Hyderabad's Srishti art gallery unveils 15th edition of Emerging Palettes

The Hindu16-06-2025

In its 15th edition, Emerging Palettes returns to Srishti Art Gallery in collaboration with Goethe-Zentrum Hyderabad, presenting young contemporary artists who are pushing the boundaries of material and memory. Selected from over 300 entries, this year's 11 participating artists explore diverse mediums ranging from textiles and ceramics to steel, wood, and video installation. They craft textured narratives rooted in identity, belonging, and transformation.

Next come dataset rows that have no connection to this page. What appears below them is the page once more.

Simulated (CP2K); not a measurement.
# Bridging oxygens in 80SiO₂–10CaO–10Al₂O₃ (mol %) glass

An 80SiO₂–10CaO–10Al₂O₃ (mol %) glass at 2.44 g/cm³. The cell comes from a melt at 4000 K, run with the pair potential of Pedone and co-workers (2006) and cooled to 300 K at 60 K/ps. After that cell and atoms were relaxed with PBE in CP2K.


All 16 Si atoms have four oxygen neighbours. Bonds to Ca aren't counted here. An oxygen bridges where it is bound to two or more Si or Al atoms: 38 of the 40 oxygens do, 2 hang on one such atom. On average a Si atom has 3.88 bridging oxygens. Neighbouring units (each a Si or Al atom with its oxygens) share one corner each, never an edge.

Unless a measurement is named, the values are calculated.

The final lineup — Aaryama Somayaji, Deepanwita Das, Farhin Afza, Hasan Ali Kadiwala, Manu N (Manushya), Moumita Basak, Nayanjyoti Barman, Nirmal Mondal, Pathik Sahoo, Vishnu CR, and Yogesh Hadiya — was chosen by a jury comprising Amit Kumar Jain, Varunika Saraf, Jaiveer Johal, and Lakshmi Nambiar, who also helms Srishti as founder and curator.
This year's curatorial focus, Pushing Boundaries of Materiality, is compelling. The show highlights how artists are thinking beyond canvas and conventional form, and engaging with textiles, ceramics, steel, found objects, and video. From narratives in stitched installations to the reuse of discarded materials, each practice becomes a dialogue between form and idea, reminding viewers that the material can become a narrative force.
For Nirmal Mondal, a graduate of Kala Bhavana, Visva-Bharati University, that narrative emerges from clay. Working in Santiniketan, he draws on the terracotta temples of Murshidabad and the dwindling craftspeople who once built them. 'My work is a way of conserving the stories I grew up with,' he says, adding, 'Ceramic holds memory better than paper.'
Manu N (Manushya), who studied at the Bengaluru School of Visual Arts and Karnataka Chitrakala Parishath, blends industrial and natural materials to explore the vulnerability and endurance carried in both Nature and the human body. In his stainless steel Inflorescence, floral structures form branching clusters and patterns. The artwork reflects his interest in botanical systems and the small-scale industry he runs. Meanwhile, his organic, coral-like forms stem from a desire to create works that 'symbolise the creation of life.' He explains, 'Salt and terracotta symbolise land and ocean. That duality reflects where we come from.'
Farhin Afza, who received her MVA in Graphic Arts from University of Hyderabad in 2024, anchors her multimedia work in the rituals of Muslim domestic life. Her piece Dastarkhwaan reimagines the everyday dining spread as a political site. 'My work explores ideas of home, memory and identity,' she says. 'It is personal, at the same time political.' Incorporating everyday domestic objects, video, and textiles, Afza's work speaks softly but forcefully to belonging and marginality.
Aaryama Somayaji, who holds a B.Des from National Institute of Design, Andhra Pradesh, and an MA in Fine Arts from LASALLE College of the Arts, Singapore, creates dreamlike works rooted in folklore, oral traditions, and imagined memory. Her Heirloom Recipe Chart series is in acrylic wash and watercolour pencil on banana-fibre paper she made a decade ago. Her work is a 'maximalist approach to abstraction' and explores the language of recipes as cultural inheritance. 'They are sort of gestures or whispers that are told to you as recipes... add a little bit of this, a little bit of that,' she explains. A culmination of ingredients, approximations, and even gaps where history has erased memory or left space for future generations to fill in themselves.
Other featured artists present equally potent material narratives. Deepanwita Das evokes botanical decay and emotional vulnerability through layered lithographs and stitching. Hasan Ali Kadiwala offers quiet, poetic etchings around displacement and spiritual longing.
Moumita Basak uses recycled textiles and embroidery to reflect on gender and ecological justice. Nayanjyoti Barman builds fragile assemblages from plywood and wire to explore migration and memory in Northeast India. Pathik Sahoo works with iron, brass, and tin to reconstruct vanished rural festivals and communal rhythms. Vishnu CR transforms wood into large-scale sculptures inspired by carpentry traditions and childhood puzzles. Yogesh Hadiya layers satire and metaphor into dense woodcuts championing social critiques.
(Emerging Palettes 15 is on view at Srishti Art Gallery, Jubilee Hills, Hyderabad, till July first week)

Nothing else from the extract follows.